In the days before the Food Network, I used to watch cooking shows with French chefs on public television. The shows introduced me to the term mise en place at a young age, and it wasn’t until I started cooking for myself that I learned how essential this way of thinking became in my cooking.
Mise en place means that everything is put in its place. I am a naturally organized person, so when I cook and my husband walks in, he doesn’t feel like a tornado went through the kitchen! You want your cooking to be fluid. You shouldn’t have too many distractions, such as realizing you forgot to chop up some celery after you cleaned the cutting board. If you’re following a recipe, read the entire recipe a couple times before getting all your materials together. If you’re just winging it, think of what ingredients you’ll need, what equipment you’ll use, and what your methods are. I’m a little tight on space in the kitchen, so being well-prepared is essential for my sanity. Here’s a few tips on getting your mise en place on:
- Mise en place for the whole week! When I get home from the grocery store, I rinse and chop up green onions and cilantro and put them in a plastic container with paper towels so they’ll stay fresh. I use these for garnishes in soups and stir-fries all the time, so they never sit for long in my fridge. This is also great if you’re trying to eat healthier. You’ll tend to eat more fruits and vegetables that are already cut than reach for unhealthier things.
- Use one cutting board to prep all your produce, and a separate cutting board for meats: I like a wooden cutting board for fruits and vegetables, and a large plastic one for meats.
- Organize your prepped ingredients in separate bowls so you can add them to the pot in the order used in the recipe.

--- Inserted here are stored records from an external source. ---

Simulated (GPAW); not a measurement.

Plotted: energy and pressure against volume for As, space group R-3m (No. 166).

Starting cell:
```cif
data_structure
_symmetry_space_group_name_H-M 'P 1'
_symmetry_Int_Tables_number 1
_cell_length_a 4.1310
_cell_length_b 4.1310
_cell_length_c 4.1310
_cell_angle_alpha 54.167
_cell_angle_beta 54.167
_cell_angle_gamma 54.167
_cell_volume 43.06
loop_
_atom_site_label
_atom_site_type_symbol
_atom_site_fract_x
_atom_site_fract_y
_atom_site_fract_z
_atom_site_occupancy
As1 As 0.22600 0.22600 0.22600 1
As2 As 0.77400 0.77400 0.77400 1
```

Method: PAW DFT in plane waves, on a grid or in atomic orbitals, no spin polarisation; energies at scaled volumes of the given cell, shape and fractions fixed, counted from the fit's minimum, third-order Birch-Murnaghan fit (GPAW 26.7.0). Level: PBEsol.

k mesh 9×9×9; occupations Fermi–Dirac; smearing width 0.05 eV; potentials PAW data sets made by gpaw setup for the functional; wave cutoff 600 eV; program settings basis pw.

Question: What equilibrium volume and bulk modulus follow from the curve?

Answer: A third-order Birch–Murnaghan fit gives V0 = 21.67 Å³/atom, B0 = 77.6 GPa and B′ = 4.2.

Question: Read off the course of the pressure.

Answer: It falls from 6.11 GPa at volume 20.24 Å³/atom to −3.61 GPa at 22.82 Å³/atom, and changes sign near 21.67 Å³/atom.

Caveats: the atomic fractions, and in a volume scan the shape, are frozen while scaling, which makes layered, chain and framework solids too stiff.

- Clean as you go! So important. Wipe down counters, clean big pots and pans, and minimize the clutter. The messier you are, the more your cooking gets hampered. One time, someone (who shall remain nameless) decided to make dinner for us, and it was something she hadn’t made before. Although the intent was sweet, my kitchen looked like it was going through a home renovation! Cleaning as you go will streamline the process.
- Review your cooking process. Can you sear something in a pan and then finish it off in the oven? If so, use an oven-safe frying pan and you won’t have to use a separate roasting pan in the oven. Think of what equipment you can combine to save you time on washing extra equipment.
- Mise en place your pantry. Organize and separate items in your pantry, like canned beans, canned veggies and tomatoes and spices. Knowing they’re there at a quick glance while thinking of what to make for dinner can help you make healthy decisions. For example, you can quickly transform plain ground turkey into turkey chili with beans and tomatoes.
Making sure you have everything mise en place will make cooking easier and more enjoyable. How cool would it be to just dump a bowl of veggies to sauté, rather than realize you’ve forgotten to cut red bell peppers, and meanwhile burning the onion and garlic on the stove because you’re scrambling?